Memoirs are written for many, many reasons. One of them is to find understanding and figure out how to forgive. I’m reading Through the Glass by Shannon Moroney and she’s doing just that in her book. Shannon, a woman from Ontario, married a man who went on to commit despicable crimes. The crimes had nothing to do with Shannon but being associated with him, the public found her guilty, too.
Her memoir follows her through the process of dealing with a man she has known and loved as a husband, and a man who has kidnapped and sexually assaulted two women in 2005. Her husband and the violent criminal are the same person, Jason. How does she reconcile this?

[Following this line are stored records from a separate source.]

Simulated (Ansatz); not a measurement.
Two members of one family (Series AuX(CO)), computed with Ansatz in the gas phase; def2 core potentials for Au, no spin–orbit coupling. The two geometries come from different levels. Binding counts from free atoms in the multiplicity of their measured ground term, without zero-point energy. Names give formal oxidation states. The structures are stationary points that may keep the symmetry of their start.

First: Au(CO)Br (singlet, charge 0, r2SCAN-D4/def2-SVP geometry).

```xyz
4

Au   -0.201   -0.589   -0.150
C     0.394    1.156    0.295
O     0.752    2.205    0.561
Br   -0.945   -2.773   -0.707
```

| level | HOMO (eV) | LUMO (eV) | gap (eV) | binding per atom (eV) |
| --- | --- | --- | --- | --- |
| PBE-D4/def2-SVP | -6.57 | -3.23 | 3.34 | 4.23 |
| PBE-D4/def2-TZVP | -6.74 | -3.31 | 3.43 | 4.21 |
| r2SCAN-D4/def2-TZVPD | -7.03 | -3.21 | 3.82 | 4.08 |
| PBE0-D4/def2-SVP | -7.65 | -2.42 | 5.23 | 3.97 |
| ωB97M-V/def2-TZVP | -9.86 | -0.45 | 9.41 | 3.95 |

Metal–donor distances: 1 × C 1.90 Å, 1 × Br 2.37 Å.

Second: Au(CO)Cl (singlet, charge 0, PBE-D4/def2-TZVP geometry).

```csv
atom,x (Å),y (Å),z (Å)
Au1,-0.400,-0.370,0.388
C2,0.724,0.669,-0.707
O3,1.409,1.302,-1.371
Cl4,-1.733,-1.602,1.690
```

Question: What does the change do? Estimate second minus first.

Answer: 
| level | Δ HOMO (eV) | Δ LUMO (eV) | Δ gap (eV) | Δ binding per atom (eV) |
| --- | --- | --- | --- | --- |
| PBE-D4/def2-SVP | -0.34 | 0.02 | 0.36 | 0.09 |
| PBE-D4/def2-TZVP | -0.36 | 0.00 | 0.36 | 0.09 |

When Shannon first met Jason Staples, he was on parole after serving time for second-degree murder. However, Shannon believed in second chances and had seen how kind, thoughtful and generous Jason was with the people around him. She discovered his childhood was brutal, suffering abandonment by his parents and adoptive mother and being sexually abused, among other issues. Shannon thinks that after spending 10 years behind bars; Jason has worked through his challenges. It was all in the past and Jason posed no threat to her or anyone else. She was wrong.
On Nov. 7, 2005, while working in a shop in Peterborough, Jason unleashed his sexual fury on two women. He took them to the home he shared with Shannon while she was away. He kept the women in the basement for several hours before calling 9-1-1 and confessing to his crimes. Shannon was floored when she heard the news from police, delivered to her Toronto hotel door while she was at a conference. She asked herself why hadn’t she known that Jason was still a dangerous man.
While Jason was going through the justice system, Shannon was also convicted by family and friends and people who thought she should have known Jason was dangerous. She called this the “ripple effect of crime.” She lost her job and was filled with regret and anger over Jason’s actions. However, her questions for Jason weren’t answered because he was locked away in prison. This was when she was forced to take on the justice system and started looking at offenders in a completely different way, the restorative justice way.
Restorative Justice (RJ) is defined as a response to crime that focuses on restoring the losses suffered by victims, holding offenders accountable for the harm they have caused, and building peace within communities. It’s certainly not a cut and dried philosophy, it’s complicated – complicated by emotions and thoughts and opinions and by the fact we’re human and not one approach works for everyone.
Eventually, Shannon was allowed to see Jason. She confronted him about his crimes and how they deeply marked many, many people. Through further visits with the criminal, a human emerges as Jason takes responsibility for his terrible acts. It helps Shannon realize that while prisons protect us from prisoners, they also protect prisoners. The people who are locked up are safe from facing those who have suffered loss and unbearable heartbreak. It’s not right. Instead, offenders should be held accountable to their victims as well as the offender’s own families. Prisoners also need to address the root causes of their crimes and get the proper help.
Shannon found a path to healing via confrontation and communication and thinks RJ is society’s way forward. Restorative justice gave her the opportunity to escape a lifetime of being dragged down into the mire with Jason. She thinks the RJ experience is a lot healthier than holding on to anger and wanting retribution. Restorative justice is a way to discover compassion, forgiveness and hope while going through incredible moments of grief, anger and shame. Shannon is asking that the Canadian justice system prioritize rehabilitation over punishment and compassion over dehumanization.
Jason Staples was convicted on a total of 10 counts relating to his abduction and assault of the women. In 2008, he was declared a dangerous offender. In 2013, he was ordered to pay his two victims more than $1.8 million CAD.
I am in awe of how Shannon opened up about her journey in her memoir. Her writing is emotional and, at times, raw with regret and rage. I can feel the love she had, and still has, for the man she once called husband. She gives us several examples from her experiences with the punitive system that back up the restorative justice approach. I’m not sure if I fully believe restorative justice will work for everyone just by reading her book. But she gave me a lot to think about.